Christmas is a time for all the family!

Except that half of my family is dead. My sister in 2003 at the age of 27, my mother in 2017 at the age of 58 and my brother, also in 2017 at the age of 38. I am now older than both my sister and brother were when they died. At times, that really hurts.

My mother loved Christmas, and though after the death of my sister, the light went largely out of my mother, Christmas was a time of the year where some of it came back just for a little while.

I don’t want to put a dampener on anyone’s Christmas but this automatic assumption that society seems to have, which is further reinforced by the media marketers, that Christmas is a happy and joyous time for all is not only inaccurate but can be damaging.

Christmas time is the time to be jolly...

Those who struggle at this time of the year, myself included, can end up feeling that they have to hide how they are feeling and not seek the support that they may well need to get them through the festive season. They may plaster a smile on their face while they are being torn apart inside. With the already increasing demand on mental health services, we surely don’t need to be storing anymore problems for them to be dealing with.

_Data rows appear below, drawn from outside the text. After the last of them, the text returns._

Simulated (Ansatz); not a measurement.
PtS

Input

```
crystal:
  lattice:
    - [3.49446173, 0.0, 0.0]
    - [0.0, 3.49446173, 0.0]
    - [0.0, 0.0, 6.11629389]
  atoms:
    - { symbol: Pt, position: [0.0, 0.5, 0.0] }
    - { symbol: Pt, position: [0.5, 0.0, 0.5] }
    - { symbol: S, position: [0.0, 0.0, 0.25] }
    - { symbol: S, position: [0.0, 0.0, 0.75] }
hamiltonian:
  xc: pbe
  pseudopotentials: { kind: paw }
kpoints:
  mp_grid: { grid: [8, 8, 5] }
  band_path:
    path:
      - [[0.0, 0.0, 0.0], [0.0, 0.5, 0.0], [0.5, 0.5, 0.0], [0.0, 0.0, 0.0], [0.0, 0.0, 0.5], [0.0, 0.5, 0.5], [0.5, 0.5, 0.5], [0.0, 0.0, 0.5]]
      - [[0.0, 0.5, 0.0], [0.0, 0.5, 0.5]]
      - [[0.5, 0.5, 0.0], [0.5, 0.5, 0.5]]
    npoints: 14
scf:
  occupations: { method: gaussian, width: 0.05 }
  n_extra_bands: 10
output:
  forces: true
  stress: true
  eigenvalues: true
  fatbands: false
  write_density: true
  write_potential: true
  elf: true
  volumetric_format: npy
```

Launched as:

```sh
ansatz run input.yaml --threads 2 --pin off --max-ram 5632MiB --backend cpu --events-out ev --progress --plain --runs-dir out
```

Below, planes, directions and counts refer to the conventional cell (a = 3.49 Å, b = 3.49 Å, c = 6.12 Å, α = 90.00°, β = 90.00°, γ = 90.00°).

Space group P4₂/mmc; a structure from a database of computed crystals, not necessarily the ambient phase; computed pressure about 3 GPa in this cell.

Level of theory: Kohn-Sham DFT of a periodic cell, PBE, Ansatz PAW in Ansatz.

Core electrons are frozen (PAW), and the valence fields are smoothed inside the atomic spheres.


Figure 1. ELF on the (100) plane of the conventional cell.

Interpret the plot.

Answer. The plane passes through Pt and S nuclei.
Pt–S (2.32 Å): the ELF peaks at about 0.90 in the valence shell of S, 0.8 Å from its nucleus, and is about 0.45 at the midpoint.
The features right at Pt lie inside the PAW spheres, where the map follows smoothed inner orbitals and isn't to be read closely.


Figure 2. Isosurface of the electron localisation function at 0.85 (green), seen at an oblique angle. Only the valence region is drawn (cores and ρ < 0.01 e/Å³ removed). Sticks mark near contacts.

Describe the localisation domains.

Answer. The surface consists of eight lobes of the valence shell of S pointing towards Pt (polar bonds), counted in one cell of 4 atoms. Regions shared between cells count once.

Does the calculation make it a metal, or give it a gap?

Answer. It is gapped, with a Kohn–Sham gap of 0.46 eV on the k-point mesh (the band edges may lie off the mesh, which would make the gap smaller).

It’s only one day of the year right?

No, not for many years has it been just one day of the year. It starts around mid-October and even extends over the actual day itself. Limiting exposure to the false ideal of the family and Christmas can be done to an extent, but it is ingrained in people. I have over the years been called grouch, Scrooge and misery guts by people who, in general, are nice people because they don’t think. They mean no harm, they just don’t think. Even when I have explained why this time of year is hard for me, the range of unhelpful responses I often get is astounding. They can range from “Oh, cheer up” to “You should be over that by now.”

Dear Grief, I did not invite you. Please leave my heart alone.

That is the thing about grief, it is an uninvited guest who never fully leaves. Sadly, at this time of the year, grief sometimes brings its friends and they all have a party in the aching hearts of those who have suffered or are suffering not just from the loss of a loved one.

All I would ask is that people please be a little more mindful that not everyone’s festive season will be an enjoyable one for all sorts of reason.